This Spring two of my favorite space opera series will be getting new books: the next book in the Murderbot Diaries by Martha Wells, and the next book set in the universe of the Imperial Radch, by Ann Leckie! For me personally, either of these is a major event, and while I’ve already read them to write this review, I look forward to rereading them when they come out, in order to share the reading experience with pals.
Platform Decay, the eighth book in the Murderbot Diaries series by Martha Wells, will be released May 5th from Tor Books. In it, Murderbot is on a rescue mission, extracting a group of humans from a terrible situation on a ring-shaped station that offers a lot of peril. The group includes both people who already know Murderbot, and new humans it needs to win over – and includes children. Murderbot interacting with children is one of my favorite scenarios, so I am super into that part.

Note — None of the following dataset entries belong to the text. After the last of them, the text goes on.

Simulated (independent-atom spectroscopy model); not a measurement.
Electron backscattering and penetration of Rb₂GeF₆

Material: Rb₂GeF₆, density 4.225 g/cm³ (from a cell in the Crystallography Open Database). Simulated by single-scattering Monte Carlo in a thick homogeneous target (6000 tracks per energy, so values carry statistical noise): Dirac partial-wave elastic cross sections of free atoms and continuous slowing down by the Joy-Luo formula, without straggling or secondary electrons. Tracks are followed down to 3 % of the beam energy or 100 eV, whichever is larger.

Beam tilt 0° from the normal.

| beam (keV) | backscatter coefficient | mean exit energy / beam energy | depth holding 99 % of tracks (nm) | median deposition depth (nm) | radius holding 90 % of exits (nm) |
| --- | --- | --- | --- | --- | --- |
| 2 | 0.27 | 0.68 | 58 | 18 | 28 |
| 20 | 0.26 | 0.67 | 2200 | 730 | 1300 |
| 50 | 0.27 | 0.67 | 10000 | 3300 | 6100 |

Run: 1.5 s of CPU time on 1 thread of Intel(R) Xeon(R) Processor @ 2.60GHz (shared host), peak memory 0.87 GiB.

At 256 pages, Platform Decay is technically a novel, but in pacing and scope it feels more like the novellas of the series. For me, Network Effect, the fifth book in the series, is still an outlier with its much more novelistic scope and expansive page count.
Platform Decay offers one adventure with some dips into Murderbot’s recent past to catch us up since the events of the seventh book, System Collapse. If you don’t remember what happened back in System Collapse, I suggest a quick reread before reading Platform Decay. Not because the plot or even the setting continues, but because there are casual mentions of previous events that it is nice to understand effortlessly.
Platform Decay is the first new Murderbot book since the TV show on Apple+ launched and I imagine there are now a whole slew of new fans of Alexander Skarsbot who are curious about the books. To you, new fans, I say: read the books in order! They are all very good and you will appreciate the context as you go forward.
And then a week later, we get Radiant Star by Ann Leckie!
In Radiant Star, we are presented with the fairly isolated underground city of Ooioiaa. Ooioiaa is alone on its planet, where it houses the seat of the system’s dominant religion, the Temporal Location of the Radiant Star. When a representative of the Radch shows up to annex the system into the Radch Empire, she and her tea-drinking team of colonizers get embroiled in generations of local politics. Several seemingly disparate storylines are woven together as an untenable situation in the city, which cannot feed itself, worsens.
Radiant Star is coming out from Orbit on May 12, and while it is technically a standalone, it takes place in the same universe as The Imperial Radch trilogy. And its main events mostly happen after the events of the trilogy, in the same era as her other technical standalones in that universe, Provenance and Translation State.
The narrator, however, who has a terrific voice and sometimes tantalizingly uses first person, seems to be telling us this story from a couple hundred years later. Leckie’s writing is a masterclass in point of view, for instance with Breq’s first person narration in the Imperial Radch trilogy and the first and second person narration in Leckie’s fantasy novel The Raven Tower. I would probably read any story at all if I was guaranteed that the Radiant Star narrator would be telling it to me.
Just as I have been pleasantly surprised to learn that some people have read Provenance without reading the Imperial Radch trilogy first and loved it, I imagine there will also be people who read Radiant Star as their first Ann Leckie book and love it. I do think Radiant Star could be a fabulous entrypoint into this universe, though knowledge of the Radch culture (and knowledge of the events of the trilogy) both enhance the satisfaction of a reading experience. Therefore for anyone who reads this one first, I bet it would be a really enjoyable reread after you read all the others as well.
I’m declaring May of 2026 to be Space Opera Month!